Divergence $\int_{-\pi}^{\pi} |D_n(x)|dx$ for Dirichlet kernel as $n\to\infty$

Question

Let $D_n(x)$ be the Dirichlet kernel defined by $$D_n(x):=\frac{\sin\frac{(2n+1)x}{2}}{2\pi\sin\frac{x}{2}}$$where $D_n(0)$ can be set to $\frac{2n+1}{2\pi}$ if we desire it to be continuous. Another expression for $D_n$ is $$D_n(x)=\frac{1}{\pi}\Bigg(\frac{1}{2}+\sum_{k=1}^n \cos kx \Bigg).$$I read that $\lim_{n\to\infty}\int_{-\pi}^{\pi}|D_n(x)|dx=+\infty$, but I cannot prove it rigourously. How can it be done? Thank you so much!!!

Answer 1

We know the sine rather well, that allows us to transform the integral

$$\int_{-\pi}^\pi \lvert D_n(x)\rvert\,dx$$

into something whose behaviour we can easier recognise. By symmetry, we need only consider the interval $[0,\pi]$. I don't like to type too many fractions either, so make the substitution $y = \frac{x}{2}$. Then we have

$$C_n := \int_{-\pi}^\pi \lvert D_n(x)\rvert\,dx = \frac{2}{\pi}\int_0^{\pi/2} \frac{\lvert\sin ((2n+1)y)\rvert}{\sin y}\,dy.$$

We can better analyse the behaviour if we get rid of the sine in the denominator. Replacing $\sin y$ with $y$ doesn't change much near $0$, where the most interesting things happen, so let's write

$$\frac{\pi}{2} C_n = \underbrace{\int_0^{\pi/2} \frac{\lvert \sin ((2n+1)y)\rvert}{y}\,dy}_{A_n} + \underbrace{\int_0^{\pi/2} \lvert \sin ((2n+1)y)\rvert \biggl(\frac{1}{\sin y} - \frac{1}{y}\biggr)\,dy}_{B_n}.$$

Since $\frac{1}{\sin y} - \frac{1}{y}$ is analytic in $\{ y : \lvert y\rvert < \pi\}$ and strictly positive on the open interval $(0,\pi)$, $B_n$ is positive and bounded above by $$B := \int_0^{\pi/2} \frac{1}{\sin y} - \frac{1}{y}\,dy.$$

If we care, it is not hard to show that $B_n \to \frac{2}{\pi}B$.

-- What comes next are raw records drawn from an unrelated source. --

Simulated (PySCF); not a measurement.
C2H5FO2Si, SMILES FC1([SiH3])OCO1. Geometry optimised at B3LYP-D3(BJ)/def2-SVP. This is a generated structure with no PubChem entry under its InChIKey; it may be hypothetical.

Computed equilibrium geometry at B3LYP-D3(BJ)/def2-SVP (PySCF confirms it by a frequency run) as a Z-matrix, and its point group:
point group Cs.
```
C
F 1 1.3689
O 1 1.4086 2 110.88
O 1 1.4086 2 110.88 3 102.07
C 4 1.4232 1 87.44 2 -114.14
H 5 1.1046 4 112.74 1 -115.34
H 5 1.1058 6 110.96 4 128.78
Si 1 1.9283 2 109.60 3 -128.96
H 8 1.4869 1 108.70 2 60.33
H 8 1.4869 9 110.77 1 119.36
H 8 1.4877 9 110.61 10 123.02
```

Now we can use that we know the zeros of the sine, and split the integral $A_n$ into parts between the zeros of $\sin ((2n+1)y)$. Let $z_k = \frac{k\pi}{2n+1}$, then

$$A_n = \int_0^{z_1}\frac{\sin ((2n+1)y)}{y}\,dy + \sum_{k=1}^{n-1} \int_{z_{k}}^{z_{k+1}} \frac{\lvert\sin ((2n+1)y)\rvert}{y}\,dy + \int_{z_n}^{\frac{\pi}{2}} \frac{\lvert\sin ((2n+1)y)\rvert}{y}\,dy.$$

We can neglect the last integral, since the denominator is bounded above by $1$ over the whole interval of integration there, and the length of the interval is $\frac{\pi}{2(2n+1)}$, so the contribution of that to $A_n$ is $O(n^{-1})$. The first integral is a constant independent of $n$, substituting $u = (2n+1)y$, we find

$$\int_0^{\frac{\pi}{2n+1}} \frac{\sin ((2n+1)y)}{y}\,dy = \int_0^\pi \frac{\sin u}{u}\,du.$$

We can now estimate

$$\frac{2}{(2n+1)z_{k+1}} < \int_{z_k}^{z_{k+1}} \frac{\lvert \sin ((2n+1)y)\rvert}{y}\,dy < \frac{2}{(2n+1)z_k}$$

using the strict monotonicity of $\frac{1}{y}$ and

$$\int_{z_k}^{z_{k+1}} \lvert \sin ((2n+1)y)\rvert\,dy = \frac{2}{2n+1}.$$

Summation yields

$$\frac{2}{\pi}(H_n - 1) < \sum_{k=1}^{n-1} \int_{z_{k}}^{z_{k+1}} \frac{\lvert\sin ((2n+1)y)\rvert}{y}\,dy < \frac{2}{\pi} H_{n-1}$$

where $H_m = \sum\limits_{k = 1}^m \frac{1}{k}$ is the $m$-th harmonic number. As $H_m = \log m + \gamma + O(m^{-1})$ with the Euler-Mascheroni constant $\gamma$, we altogether obtain $A_n = \dfrac{2}{\pi}\log n + O(1)$, and therefore

$$C_n = \frac{4}{\pi^2}\log n + O(1).$$